Jesuit Father Daniel Berrigan Dead at 94

Father Daniel Berrigan, S.J.
Father Daniel Berrigan, S.J.

Jesuit Father Daniel Berrigan, an early critic of U.S. military intervention in Vietnam who for years challenged the country’s reliance on military might, died April 30 at the Jesuit residence on the campus of Fordham University, the Bronx. He was 94.

The author of several books of poetry and one of the first Catholic priests to receive a federal sentence for peace activism, Father Berrigan protested government policies in word and in deeds, which garnered several stays in jail and in federal prison.

A funeral Mass was planned for May 6 at St. Francis Xavier Church, Manhattan. Family members and others were to gather prior to the Mass for a peace witness followed by a march to the church.

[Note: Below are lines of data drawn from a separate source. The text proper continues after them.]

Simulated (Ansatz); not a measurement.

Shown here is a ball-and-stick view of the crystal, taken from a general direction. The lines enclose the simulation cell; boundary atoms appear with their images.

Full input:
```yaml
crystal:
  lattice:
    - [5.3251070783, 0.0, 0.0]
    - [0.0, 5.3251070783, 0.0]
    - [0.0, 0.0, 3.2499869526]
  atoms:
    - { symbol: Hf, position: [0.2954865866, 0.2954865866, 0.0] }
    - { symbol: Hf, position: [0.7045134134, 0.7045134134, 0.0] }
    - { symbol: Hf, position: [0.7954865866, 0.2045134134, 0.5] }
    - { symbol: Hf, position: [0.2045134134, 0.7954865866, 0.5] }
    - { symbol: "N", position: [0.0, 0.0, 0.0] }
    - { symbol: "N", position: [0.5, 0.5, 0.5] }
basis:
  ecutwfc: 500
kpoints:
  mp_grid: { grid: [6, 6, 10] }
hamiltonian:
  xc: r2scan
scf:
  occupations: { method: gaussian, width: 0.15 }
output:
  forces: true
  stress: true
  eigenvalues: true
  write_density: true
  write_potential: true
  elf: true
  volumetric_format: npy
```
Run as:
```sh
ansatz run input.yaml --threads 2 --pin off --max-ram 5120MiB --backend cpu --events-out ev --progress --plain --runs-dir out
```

Father Berrigan, with others, gave birth to the Plowshares movement to oppose nuclear weapons. On Sept. 9, 1980, Father Berrigan, his brother Philip, and six other demonstrators were arrested after entering the General Electric missile plant in King of Prussia, Pa., and battering intercontinental ballistic missile nose cones with hammers and pouring blood over classified defense plans.

They were found guilty of burglary, criminal mischief and criminal conspiracy and sentenced in July 1981. The Berrigan brothers, Oblate Father Carl Kabat and Baltimore lawyer John Schuchardt received the stiffest sentences, three to 10 years in prison.

The protest was the second major action for which he was arrested. On May 17, 1968, Father Berrigan and eight others entered the Selective Service office in Catonsville, Maryland, a Baltimore suburb, removed 378 files and burned them in an adjacent parking lot with what they called “homemade napalm.”

In 1939, he began the Jesuit training program.

After his novitiate, he studied philosophy at Woodstock College in Maryland, taught French, English and Latin for four years at St. Peter’s Prep in Jersey City, N.J., studied theology for three years at Weston College in Massachusetts, and was ordained on June 19, 1952.

In July 1953, Father Berrigan was sent to France for a year of study and ministerial work in a small town near Lyons. In France, he met some worker-priests who gave him, he later said, “a practical vision of the Church as she should be.”

Returning to New York in the fall of 1954, he taught French and theology at Brooklyn Prep and led teams of students working in poverty areas in Brooklyn and Manhattan’s Lower East Side.

From 1957 to 1963, he was professor of New Testament studies at LeMoyne College in Syracuse. Returning to New York in the fall of 1964, he began involvement in protest against the war in Vietnam. He helped to found the controversial Clergy and Laity Concerned About Vietnam.

In November 1965, the Jesuit superiors sent him to Latin America in what was described as a reporting assignment for Jesuit Missions magazine. His supporters interpreted the assignment as an attempt by the New York Archdiocese to silence him.

In March 1966, Father Berrigan returned to New York and anti-war activities. He was the author of more than 16 books of poetry and essays.

Later in life, his work focused ministering to people with AIDS in New York City. He also visited Zuccotti Park in New York to support the brief Occupy Wall Street movement in 2012.